The cultural landscapes of Transitional Estonia

Kõrvemaa
West of the Pandivere Upland lies the forested and paludified, sparsely inhabited Kõrvemaa, covering the areas of the modern counties of Harjumaa, Raplamaa, Järvamaa and Lääne-Virumaa. The name Kõrvemaa originates from an old Estonian word kõrb, denoting a forested area without human habitation. Only much later the same word came to be used for far-away arid areas of sparse vegetation and inhabitation, familiar to Estonians from the Bible. More than 300 place names containing the word kõrve have been listed in Estonia, many of them still in use. Inhabitation has become even sparser in some places.

The abundant water in Kõrvemaa is caused by the outflow of ground water in springs at the foot of the Pandivere Upland and by the general plain relief. The greater part of Kõrvemaa is covered with mires (the most characteristic of Kõrvemaa being raised bogs with numerous bog-pools) and forests. The landscape of Northern Kõrvemaa is more variegated, having also kame fields and esker systems. In the southern part, small drumlins rise from the level mires

Kõnnumaa
In folk use, kõnnumaa denotes places of poor soil that rise somewhat higher from the surrounding paludified areas. Such places are quite numerous in the central part of Transitional Estonia, where there are plenty of place names containing the word Kõnnu, especially around the towns of Järvakandi and Lelle. Kõnd is naturally characterised by poor, either paludified or sandy, soil. It can be covered with forest, mire or grassland, or by a former field. Farmlands are few, fields having been cultivated in higher areas.

Kõnnumaa is sparsely populated. The villages are small and separated from each other by mires and forests. The main centres are Lelle Village and Järvakandi, known as the centre of Estonian glass works. The large forests of the area were the reason why glass works were established here a century ago, as the works used plenty of firewood.

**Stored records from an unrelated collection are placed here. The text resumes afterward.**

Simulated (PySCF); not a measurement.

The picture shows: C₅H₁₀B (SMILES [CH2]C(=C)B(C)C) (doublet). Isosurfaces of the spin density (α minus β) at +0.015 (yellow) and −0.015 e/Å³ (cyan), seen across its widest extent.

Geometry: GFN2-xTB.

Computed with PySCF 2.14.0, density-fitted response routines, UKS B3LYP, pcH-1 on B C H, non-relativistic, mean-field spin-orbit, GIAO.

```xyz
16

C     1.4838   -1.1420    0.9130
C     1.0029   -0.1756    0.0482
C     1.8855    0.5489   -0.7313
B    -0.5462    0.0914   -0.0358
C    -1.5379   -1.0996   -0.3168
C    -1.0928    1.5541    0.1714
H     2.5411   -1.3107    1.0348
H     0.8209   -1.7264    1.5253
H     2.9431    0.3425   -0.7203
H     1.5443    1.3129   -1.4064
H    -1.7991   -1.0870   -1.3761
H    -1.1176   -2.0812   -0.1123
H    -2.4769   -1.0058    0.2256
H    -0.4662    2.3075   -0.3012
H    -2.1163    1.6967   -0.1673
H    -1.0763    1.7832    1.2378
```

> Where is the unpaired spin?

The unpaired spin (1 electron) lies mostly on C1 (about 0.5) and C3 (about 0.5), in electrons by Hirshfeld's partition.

The forests of Vändra An old name for a large area of Estonian forests is the Vändra forest; the name has been used to denote landscapes surrounding the country town of Vändra for a long time. As the forests were plentiful there, Vändra developed into a large lumbering centre more than a hundred years ago. For the same reason, Vändra was known as a bear habitat. Now, the greater part of Vändra forests has been cut. Because of extensive drainage in the 1960s and 1970s, the banks of the rivers and streams of the area have been made into fields. Therefore Vändra is not surrounded by great forests any more, but Vändra is included in the Soomaa landscape area, which is still one of the most forested areas in Estonia.

Jakobson's Kurgja
The Kurgja Farm Museum is located about 15 km north of Vändra beside the Pärnu River. The Kurgja farm museum is a ‘living museum’. Dairy cattle and sheep are bred here, everyday farming is carried out on the fields, and a restored water mill on the Pärnu River is in working order. On special days museum visitors can take part in farm work. Open-air theatre performances and concerts are held on the museum grounds. The museum has been created at the farm of one of the leaders of the Estonian national awakening in the 19th century, Carl Robert Jakobson.